Beef heart tends to constrict and solidify when cooked, rather than turn into loose stringy bits like other meats.
They make good kebabs according to a recipe I found...
Marinated overnight in ground cumin, garlic, chilli and oregano mixed with olive oil and red wine vinegar, the thinly sliced heart is then concertinaed onto wooden skewers before being grilled over hot coals.
Cooked quickly like this means the meat has little opportunity to constrict and toughen up. The light charring of the barbecued meat adds a warm, deep savoury note and the marinade, pepped up with the sharpness of vinegar, really lifts the dish.
After 5-6 minutes over hot charcoal, the meat was picked off the skewer onto a hot flatbread and served with rocket, a few spoonfuls of mayonnaise and the leftover marinade cooked down with some tomato puree.
And here is a recipe for spiced ox heart...
serves 6
1 kg (2 lb) ox heart, hard parts and sinews removed, cut into cubes
1 tbsp cooking oil
3 tbsp (1 1/2 oz) 40 g butter
2 large onions, chopped
1 clove garlic, crushed
2 tsp salt
freshly ground black pepper to taste
375 ml (12 fl oz) meat stock
2 bay leaves or lemon leaves
3 whole cloves
1/2 tsp each Mixed Spice (All Spice / Pumpkin pie spice) and grated nutmeg
2 tbsp lemon juice
4 tbsp plain flour
method
1. Brown meat in heated cooking oil and butter in a heavy-based saucepan.

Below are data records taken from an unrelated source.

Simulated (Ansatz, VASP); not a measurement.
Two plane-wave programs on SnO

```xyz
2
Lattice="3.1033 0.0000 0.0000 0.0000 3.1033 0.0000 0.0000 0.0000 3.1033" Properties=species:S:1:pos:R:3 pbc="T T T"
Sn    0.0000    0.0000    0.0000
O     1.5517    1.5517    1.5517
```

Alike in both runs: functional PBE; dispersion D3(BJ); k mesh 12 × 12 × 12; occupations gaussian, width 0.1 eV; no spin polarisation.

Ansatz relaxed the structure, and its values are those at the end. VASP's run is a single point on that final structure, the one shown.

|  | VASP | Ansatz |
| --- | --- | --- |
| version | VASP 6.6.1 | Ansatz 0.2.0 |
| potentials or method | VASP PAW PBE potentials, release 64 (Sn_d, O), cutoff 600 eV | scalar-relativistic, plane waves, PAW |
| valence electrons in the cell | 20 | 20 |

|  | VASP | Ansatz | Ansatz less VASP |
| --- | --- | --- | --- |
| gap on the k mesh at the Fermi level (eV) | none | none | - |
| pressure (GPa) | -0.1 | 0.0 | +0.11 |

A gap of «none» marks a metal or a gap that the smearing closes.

2. Add onion and garlic and saute until onion is translucent. Season with salt and pepper.
3. Heat meat stock and add to meat together with remaining ingredients except lemon juice and flour.
4. Cover with lid, reduce heat and simmer for 2 1/2 to 3 hours or until meat is tender.
5. Remove bay leaves or lemon leaves and stir in lemon juice.
6. Thicken sauce with a flour and water paste.